Upper vs Lower Case
Asked Answered
P

9

107

When doing case-insensitive comparisons, is it more efficient to convert the string to upper case or lower case? Does it even matter?

It is suggested in this SO post that C# is more efficient with ToUpper because "Microsoft optimized it that way." But I've also read this argument that converting ToLower vs. ToUpper depends on what your strings contain more of, and that typically strings contain more lower case characters which makes ToLower more efficient.
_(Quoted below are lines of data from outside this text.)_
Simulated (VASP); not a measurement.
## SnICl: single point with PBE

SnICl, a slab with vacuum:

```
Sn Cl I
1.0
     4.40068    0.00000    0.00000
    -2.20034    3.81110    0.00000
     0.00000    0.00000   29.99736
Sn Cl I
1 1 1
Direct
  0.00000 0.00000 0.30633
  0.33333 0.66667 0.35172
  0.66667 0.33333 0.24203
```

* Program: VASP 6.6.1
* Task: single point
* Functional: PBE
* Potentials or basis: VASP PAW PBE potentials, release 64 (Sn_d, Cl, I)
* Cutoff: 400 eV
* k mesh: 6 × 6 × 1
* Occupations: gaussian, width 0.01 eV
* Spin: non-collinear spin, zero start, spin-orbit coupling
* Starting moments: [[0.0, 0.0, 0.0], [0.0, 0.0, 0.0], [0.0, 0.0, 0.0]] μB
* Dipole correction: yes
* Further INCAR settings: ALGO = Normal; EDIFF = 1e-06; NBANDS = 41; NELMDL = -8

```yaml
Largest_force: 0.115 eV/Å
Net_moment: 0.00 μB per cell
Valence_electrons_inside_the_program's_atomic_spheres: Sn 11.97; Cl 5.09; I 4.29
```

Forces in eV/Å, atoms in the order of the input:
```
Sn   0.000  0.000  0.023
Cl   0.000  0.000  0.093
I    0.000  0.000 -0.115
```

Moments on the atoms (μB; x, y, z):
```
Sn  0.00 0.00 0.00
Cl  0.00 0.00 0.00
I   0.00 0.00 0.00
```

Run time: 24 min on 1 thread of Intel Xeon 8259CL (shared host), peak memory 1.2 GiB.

In particular, I would like to know:

  • Is there a way to optimize ToUpper or ToLower such that one is faster than the other?
  • Is it faster to do a case-insensitive comparison between upper or lower case strings, and why?
  • Are there any programming environments (eg. C, C#, Python, whatever) where one case is clearly better than the other, and why?
Phenazine answered 24/10, 2008 at 17:47 Comment(0)
H
102

Converting to either upper case or lower case in order to do case-insensitive comparisons is incorrect due to "interesting" features of some cultures, particularly Turkey. Instead, use a StringComparer with the appropriate options.

MSDN has some great guidelines on string handling. You might also want to check that your code passes the Turkey test.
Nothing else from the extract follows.